Uh... is it alright if I ask you a question bello? Dinah Kirkland (talk) 13:54, 10 June 2017 (UTC)
Cite error message: Andalusian regional election, 1990
I note you have undone my work to improve the layout of Andalusian regional election, 1990, but would you please at least deal with the red Cite Error message that now appears at the bottom of the page: Noyster (talk), 14:13, 15 June 2017 (UTC)
- Noyster It was dealt with about one hour and a half ago. The revert was done precisely to re-format the page and add the group="p" refs in a separate section, which was done immediately afterwards. Impru20 (talk) 14:20, 15 June 2017 (UTC)
Menorca
The English spelling for Menorca is Menorca. If those are recent history WP:CONSISTENCY would require using the modern English name not the British colonial name. In ictu oculi (talk) 13:04, 3 August 2017 (UTC)
- I rather think all these "Minorca" names are invented anyway. This is more typical: Secessionism: Identity, Interest, and Strategy. Reliable modern English sources appear to give the names of those parties in Spanish or Catalan. There isn't an invented English translation, and if there is it would be with Menorca, the modern English name as newspapers. In ictu oculi (talk) 13:10, 3 August 2017 (UTC)

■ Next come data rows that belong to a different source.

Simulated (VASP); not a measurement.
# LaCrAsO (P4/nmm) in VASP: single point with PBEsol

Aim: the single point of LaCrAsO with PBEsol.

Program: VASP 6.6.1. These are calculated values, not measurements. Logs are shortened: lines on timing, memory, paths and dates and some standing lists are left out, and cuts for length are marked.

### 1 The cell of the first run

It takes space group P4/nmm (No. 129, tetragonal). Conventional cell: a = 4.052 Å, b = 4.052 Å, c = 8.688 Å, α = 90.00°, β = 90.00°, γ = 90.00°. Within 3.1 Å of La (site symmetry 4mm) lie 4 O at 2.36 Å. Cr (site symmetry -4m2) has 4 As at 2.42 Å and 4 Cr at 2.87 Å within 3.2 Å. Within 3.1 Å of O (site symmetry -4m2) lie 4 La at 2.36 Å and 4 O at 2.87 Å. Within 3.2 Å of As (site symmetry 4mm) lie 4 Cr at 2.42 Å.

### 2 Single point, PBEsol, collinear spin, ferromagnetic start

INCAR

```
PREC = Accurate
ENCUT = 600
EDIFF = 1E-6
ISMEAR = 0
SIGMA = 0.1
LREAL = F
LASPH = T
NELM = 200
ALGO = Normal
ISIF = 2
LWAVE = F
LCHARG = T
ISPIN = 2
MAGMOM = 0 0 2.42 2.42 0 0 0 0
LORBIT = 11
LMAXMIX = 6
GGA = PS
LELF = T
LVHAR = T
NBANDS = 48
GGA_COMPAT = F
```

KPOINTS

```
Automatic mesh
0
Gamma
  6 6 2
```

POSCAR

- Could you please return Santo Tomás, Minorca back to Santo Tomás, Menorca where it was. In ictu oculi (talk) 13:57, 3 August 2017 (UTC)
Comment
Regarding this Don't you think it would be way better putting as founders the full "7 magníficos"? Cheers--Asqueladd (talk) 22:58, 24 August 2017 (UTC)
ANC
Hi! The ANC did not actually call for bringing estelades, here is their official statement on the demonstration. Unfortunately, El Pais's coverage of the attacks has been notoriously biased. Thanks a lot, --Townie (talk) 15:19, 30 August 2017 (UTC)
- In the statement, they mention that if you want to bring such flag, people should do that; in no way is it a call to bring estelades. Actually, even ANC's president said that the claim was false. --Townie (talk) 15:45, 30 August 2017 (UTC)
- In their official statement, they did not encourage bringing flags, note that the proposition begins with an if.
- Since Jordi Sànchez called for people to bring flags (he did not specify which ones, estelades or senyeres - or even rojigualdas ;) -, so we should stick to the generic "flags") with the black ribbon, a possible way to phrase the sentence could be "[...], and Jordi Sànchez, president of the ANC, called for bringing flags with a black ribbon. Signs accusing the Head of State of trafficking with weapons were also present." In the interest of balance, I believe we should also add that anti-independence groups gave out Spanish flags for free in the demonstrations. --Townie (talk) 16:47, 30 August 2017 (UTC)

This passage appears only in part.